What is Green Film?
Green Film is a certification protocol for environmentally sustainable audiovisual productions. It provides producers with a concrete framework to reduce the environmental impact of their projects while maintaining efficiency and creative freedom. The certification is awarded only after a verified process that covers planning, implementation and final assessment.
Who developed the Green Film protocol?
Green Film was developed through a close collaboration between Film Commission Trentino and APPA (Agenzia Provinciale per la Protezione dell’Ambiente di Trento). This partnership ensured a strong scientific foundation and alignment with recognised environmental standards and methodologies.
How does the certification process work in practice?
The process is divided into three key phases:
• Before production: the producer submits a Sustainability Plan and commits to specific criteria through a checklist. A Sustainability Manager is appointed.
• During production: the declared measures are applied on set, covering areas such as energy, transport, catering and materials.
• After production: an independent verification body checks compliance. If the required score is reached, the Green Film certification is granted.
What areas of production does Green Film address?

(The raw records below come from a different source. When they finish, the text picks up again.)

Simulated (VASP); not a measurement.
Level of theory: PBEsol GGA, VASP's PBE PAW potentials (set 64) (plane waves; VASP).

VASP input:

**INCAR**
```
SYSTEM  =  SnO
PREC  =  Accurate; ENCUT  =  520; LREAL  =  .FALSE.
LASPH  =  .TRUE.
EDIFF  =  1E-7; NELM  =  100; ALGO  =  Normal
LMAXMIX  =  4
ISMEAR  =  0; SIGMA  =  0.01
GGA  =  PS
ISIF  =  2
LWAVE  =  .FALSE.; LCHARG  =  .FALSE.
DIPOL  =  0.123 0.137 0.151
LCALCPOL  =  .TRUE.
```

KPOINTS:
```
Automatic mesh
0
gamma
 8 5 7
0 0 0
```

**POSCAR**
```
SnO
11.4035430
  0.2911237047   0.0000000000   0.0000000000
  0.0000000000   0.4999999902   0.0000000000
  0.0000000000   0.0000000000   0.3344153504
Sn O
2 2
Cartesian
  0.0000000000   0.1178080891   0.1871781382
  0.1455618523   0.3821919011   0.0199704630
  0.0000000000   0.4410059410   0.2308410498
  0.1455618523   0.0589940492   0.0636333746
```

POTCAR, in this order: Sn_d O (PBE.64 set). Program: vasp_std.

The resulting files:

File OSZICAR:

Green Film covers the entire production workflow, including:
• energy efficiency and renewable energy use
• transport and accommodation
• catering and water management
• materials, reuse and recycling
• waste reduction
• social sustainability and crew wellbeing
• communication and audience awareness
This holistic approach ensures that sustainability is embedded across departments rather than treated as a standalone issue.
Is Green Film only suitable for small or independent productions?
No. One of Green Film’s strengths is its scalability and flexibility. The protocol can be applied to feature films, TV drama, documentaries and large entertainment formats. A notable example is X Factor Denmark, which successfully obtained certification, demonstrating that the system works even for complex, high-impact productions.
How many productions have been certified so far?
To date, 330 audiovisual works have been certified, across 10 different European countries. including 10 European feature films. These numbers reflect the growing adoption of Green Film at both national and international level.
Why is certification important, beyond environmental impact?
Certification adds credibility, transparency and comparability. For producers, it provides a clear framework and often leads to cost optimisation. For broadcasters, film commissions and public funders, it offers measurable proof that sustainability commitments are being met, rather than simply declared.
What makes Green Film different from generic “green guidelines”?
Green Film is not a voluntary set of recommendations. It is a verified certification system with measurable criteria, minimum score thresholds and third-party checks. This makes sustainability accountable and transferable across territories and co-productions.
What is the long-term goal of the Green Film project?
The ultimate objective is cultural change within the audiovisual industry. Green Film aims to normalise sustainable practices, turning them into standard production behaviour rather than exceptional measures, while fostering a shared language around sustainability across Europe and beyond.